Brussels Secretary of State for Equal Opportunities, Bianca Debaets (Christian Democrats and Flemish, CD&V) on Tuesday launched Belgium’s first application aimed at fighting harassment on the streets. The project is the result of cooperation between her department and the non-profit organization ‘Touche pas à mon pôte’ (‘Don’t touch my chum’), after which the app has been named.
A recent study by the University of Ghent indicates that 86% of women have been the victims of sexual harassment at least once; 34% of them are still being harassed today while 22% remain silent on the worst attacks. Only 3.6% go as far as lodging a complaint, Debaets said during the presentation of the project at the Institut des Hautes Etudes des Communications Sociales (IHECS – Institute of Higher Social Communication Studies) in Bruxelles.
The aim of the ‘Touche pas à ma pote’ app is to help women to report sexual harassment and mobilise passers-by. “There is too little respect for women in public places,” the secretary of state noted. “Being insulted or aggressed in the street has lasting negative effects. We cannot accept that. I call on Brussels residents to become involved.”

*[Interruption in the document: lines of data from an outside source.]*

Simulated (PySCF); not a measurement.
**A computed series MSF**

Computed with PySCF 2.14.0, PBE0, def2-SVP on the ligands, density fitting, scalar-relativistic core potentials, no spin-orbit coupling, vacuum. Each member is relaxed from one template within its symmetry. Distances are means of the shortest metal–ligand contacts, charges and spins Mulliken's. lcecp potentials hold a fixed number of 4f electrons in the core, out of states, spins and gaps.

The police also have access to data disseminated through the app and could ultimately adapt their patrols to suit.
The new tool is based on a French app, ‘Handsaway’, founded by a committed Parisian woman, Alma Guirao, and a third of whose users are men.
“This is no miracle solution, but it strengthens two important aspects,” Mrs. Debaets said. “You’re able to better see what is really happening and where, instead of just seeing the tip of the iceberg.”
‘Touche Pas A Ma Pote by Handsaway’ is now available on Google Play and, from the 9th of March, on Apple Store.